The recidivist Israeli voter
Why are Labor, Kadima and Yesh Atid, which are also announcing the possibility that they will support Netanyahu, the default choices of realistic men and women who have been through this bad scenario, with its inevitable conclusion, a number of times?
According to a Dialogue poll conducted by Prof. Camil Fuchs, which was published last week in Haaretz, if the Knesset elections are held in the coming months, we will once again get Prime Minister Benjamin Netanyahu as leader of the country. The right-religious bloc is expected to increase its strength, while the center-left bloc will be changing its internal balance of power. The coming elections will not focus on the question of Bibi (Netanyahu ) or Shelly (Yacimovich ); it's more likely that we'll get both Bibi and Shelly. This government will also be called a "national unity government," like several of its predecessors, including the one that led to the failure of the London Agreement with Jordan, its twin that helped dissolve the Oslo Accords, the government that built the settlements and the one that began the Second Lebanon War.
Shelly Yacimovich was an active member of the Labor faction when it served as a fig leaf for the most right-wing government ever to rule in Israel. It stood aside when the diplomatic process with the Palestinians collapsed. MKs Binyamin Ben Eliezer, Isaac Herzog, Eitan Cabel and Avishai Braverman have already been members of Netanyahu's cabinet. MK Raleb Majadele hastened to replace Minister of Science, Culture and Sport Ophir Pines-Paz, who refused to sit alongside Avigdor Lieberman in Ehud Olmert's government. Were it not for Defense Minister Ehud Barak's stinking maneuver, they might have participated in the bonding celebration at the Netanyahus this Rosh Hashanah. They would explain to us that it's irresponsible to disband a government when Iran wants to destroy us.
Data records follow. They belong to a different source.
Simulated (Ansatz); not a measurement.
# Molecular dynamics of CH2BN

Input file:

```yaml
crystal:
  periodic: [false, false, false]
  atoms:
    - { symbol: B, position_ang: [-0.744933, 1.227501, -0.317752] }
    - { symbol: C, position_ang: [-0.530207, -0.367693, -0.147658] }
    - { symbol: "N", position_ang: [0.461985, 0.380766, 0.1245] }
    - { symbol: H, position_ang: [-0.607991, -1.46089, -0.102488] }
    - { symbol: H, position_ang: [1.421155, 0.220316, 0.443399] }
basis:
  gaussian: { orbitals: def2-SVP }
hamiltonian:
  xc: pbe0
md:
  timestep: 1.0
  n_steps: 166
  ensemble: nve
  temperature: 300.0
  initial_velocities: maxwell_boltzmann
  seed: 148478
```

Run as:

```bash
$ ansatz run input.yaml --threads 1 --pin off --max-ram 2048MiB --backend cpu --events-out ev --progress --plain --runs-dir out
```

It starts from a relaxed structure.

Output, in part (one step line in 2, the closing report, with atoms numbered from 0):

To Yacimovich's credit it should be said that she does not hide the possibility of joining Netanyahu's government. Shortly after she was elected chairwoman of Labor she begged Pines-Paz to return to the party leadership. He expressed a willingness to consider it, on condition that the chairwoman would promise him that she would not bring the party back into the Netanyahu government. She rejected the proposal and made do without the contribution of one of the most popular people in the Labor leadership in recent years.
Last spring Yacimovich said at a public event (and even published the statement on her website ), that she would not join the government at all costs, but added: "That option exists, if my party is able to influence the diplomatic process." But how will she know if the party can influence the diplomatic process if she doesn't join the government?
Kadima leader Shaul Mofaz was recently there, in the Netanyahu government. It's true that it was only for a short time, but also at a low cost. The founder of Yesh Atid, Yair Lapid, explained that he didn't leave the good life in order to submit parliamentary questions from the opposition benches. Why do masses of Israelis, who wouldn't dream of giving their vote to Likud, support its satellite parties? Why are Labor, Kadima and Yesh Atid, which are also announcing the possibility that they will support Netanyahu, the default choices of realistic men and women who have been through this bad scenario, with its inevitable conclusion, a number of times? In criminology this phenomenon - of prisoners who return to a life of crime - is called recidivism. Meretz is the only Zionist party that has never joined a "national unity government" and its voters can rest assured that their votes will not find their way to one of the dry fig leaves lining the Netanyahu government. So why does Labor, which lost its way, receive at least 20 seats in the polls whereas Meretz, whose faction members in the Knesset have always been considered diligent and honest parliamentarians, is expected to receive no more than five seats - fewer than Kadima, whose future is behind it, and fewer even the unknown quantity called Yesh Atid?
Twenty years ago Meretz won a dozen seats and became a senior partner in the government of Yitzhak Rabin, which brought the Oslo Accords to the world and halted the madness of the settlements to some extent. Meretz has not changed its political, democratic, Jewish and social path since then. With its meager strength it is trying to rescue the honor of those ideals. It is Israeli society that has changed its face. Tossing Meretz to the sidelines is another sign that our society has lost its way.